By Keith Idec

Antoine Douglas delivered Friday night.

The undefeated Douglas dropped Hungary’s Istvan Szili three times and produced a third-round technical knockout in the main event of a “ShoBox: The New Generation” quadrupleheader from Sands Bethlehem in Bethlehem, Pennsylvania. The 22-year-old Douglas improved to 18-0-1 and recorded his 12th knockout in a scheduled 10-rounder that cemented his transition from middleweight prospect to contender.

The previously unbeaten Szili slipped to 18-1-2 (8 KOs).

Douglas’ right hand sent Szili to the canvas for the first time right near the end of the second round Friday night. Szili answered referee Gary Rosato’s count and the bell sounded soon thereafter to end the second round.

Douglas didn’t waste any time pouncing on Szili once the third round started, though. The Burke, Virginia resident dropped his 32-year-old opponent with another short right hand very early in the third round. Szili again got up, but another Douglas right left him flat on his face and forced Rosato to wave an end to the bout 29 seconds into the third round.

Douglas’ dominant win came nearly a year after he fought to a 10-round majority draw with France’s Michel Soro (27-1-1, 17 KOs) in another “ShoBox” main event last July 25 in Verona, N.Y.

Prior to Douglas defeating Szili, Russian super middleweight Arif Magomedov remained unbeaten by scoring a unanimous-decision victory over previously undefeated Derrick Webster in a 10-round fight. The shorter, busier Magomedov (16-0, 9 KOs) was the aggressor throughout their fight, while Webster spent virtually all of it moving backward, without fully committing to his punches.

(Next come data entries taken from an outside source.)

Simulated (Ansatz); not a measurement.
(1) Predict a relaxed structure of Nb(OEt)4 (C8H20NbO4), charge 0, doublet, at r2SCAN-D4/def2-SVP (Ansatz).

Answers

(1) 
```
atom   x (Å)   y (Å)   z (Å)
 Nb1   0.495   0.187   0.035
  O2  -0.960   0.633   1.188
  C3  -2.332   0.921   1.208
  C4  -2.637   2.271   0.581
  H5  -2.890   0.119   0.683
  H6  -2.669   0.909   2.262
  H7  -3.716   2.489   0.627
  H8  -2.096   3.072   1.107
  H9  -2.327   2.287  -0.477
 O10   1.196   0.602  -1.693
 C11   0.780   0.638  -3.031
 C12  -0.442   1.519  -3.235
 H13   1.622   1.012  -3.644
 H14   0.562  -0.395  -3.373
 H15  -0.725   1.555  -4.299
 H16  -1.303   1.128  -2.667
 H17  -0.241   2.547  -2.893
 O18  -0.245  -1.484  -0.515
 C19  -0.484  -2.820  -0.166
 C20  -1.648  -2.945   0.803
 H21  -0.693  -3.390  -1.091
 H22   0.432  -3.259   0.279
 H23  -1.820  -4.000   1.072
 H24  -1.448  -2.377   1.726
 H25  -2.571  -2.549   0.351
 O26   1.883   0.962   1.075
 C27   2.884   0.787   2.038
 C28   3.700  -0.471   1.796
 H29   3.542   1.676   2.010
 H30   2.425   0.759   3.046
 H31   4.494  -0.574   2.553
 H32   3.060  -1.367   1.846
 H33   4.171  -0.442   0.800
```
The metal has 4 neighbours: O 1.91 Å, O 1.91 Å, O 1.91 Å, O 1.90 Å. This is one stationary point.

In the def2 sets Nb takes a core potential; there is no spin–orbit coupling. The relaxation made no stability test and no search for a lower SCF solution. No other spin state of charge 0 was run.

A right hand by Magomedov knocked down Webster (19-1, 10 KOs), of Glassboro, New Jersey, with less than 20 seconds left in the bout and punctuated his decisive victory. Magomedov was a winner by the same large margin, 99-89, on all three scorecards.

Before the Webster-Magomedov match, San Antonio super bantamweight Adam Lopez (13-0, 6 KOs) dropped the Dominican Republic’s Eliezer Aquino (17-1-1, 11 KOs) with a right hand in the first round and boxed effectively enough for the duration of their 10-rounder to win a majority decision.

Lopez, 24, had to respect the aggressive Aquino’s power throughout the bout, but displayed toughness and skill on his way to winning on the scorecards of judges David Braslow (96-93) and Kevin Morgan (96-93). The third judge, Steve Weisfeld, scored the closely contested bout even (95-95).

In the first fight Showtime televised Friday night, Samuel Clarkson (15-3, 9 KOs), a light heavyweight from Cedar Hill, Texas, dropped favored Jerry Odom three times and produced a third-round technical knockout upset in a fight scheduled for eight rounds.

Odom (13-2, 12 KOs, 1 NC), of Washington, D.C., suffered the first true defeat of a once-promising pro career that began in October 2012. The 22-year-old Odom’s lone previous loss was a disqualification defeat to Andrew Hernandez, whom Odom hit after the bell in the fourth round of a scheduled six-rounder Jan. 9 in The Theater at Madison Square Garden. Odom avenged that defeat by knocking out Phoenix’s Hernandez (9-1-1, 1 KO, 1 NC) in the first round March 13 in Westbury, N.Y.

He had no such success against the determined, 24-year-old Clarkson, who floored Odom once late in the second round and twice early in the third before referee Shawn Clark stopped their fight at 1:15 of the third round, with Odom still on his feet. Clark halted the action after Clarkson landed an array of power punches to Odom’s head. Much of Clarkson’s success was the product of his crushing right uppercuts, which he used to knock down Odom late in the second round and early in the third.

Odom has fought at or near the super middleweight throughout his career. Clarkson came in four pounds overweight on Thursday (172¼ pounds), but Odom fought him anyway.

Clarkson has now defeated Odom and light heavyweight contender Cedric Agnew (27-2, 14 KOs) in two of his three fights this year.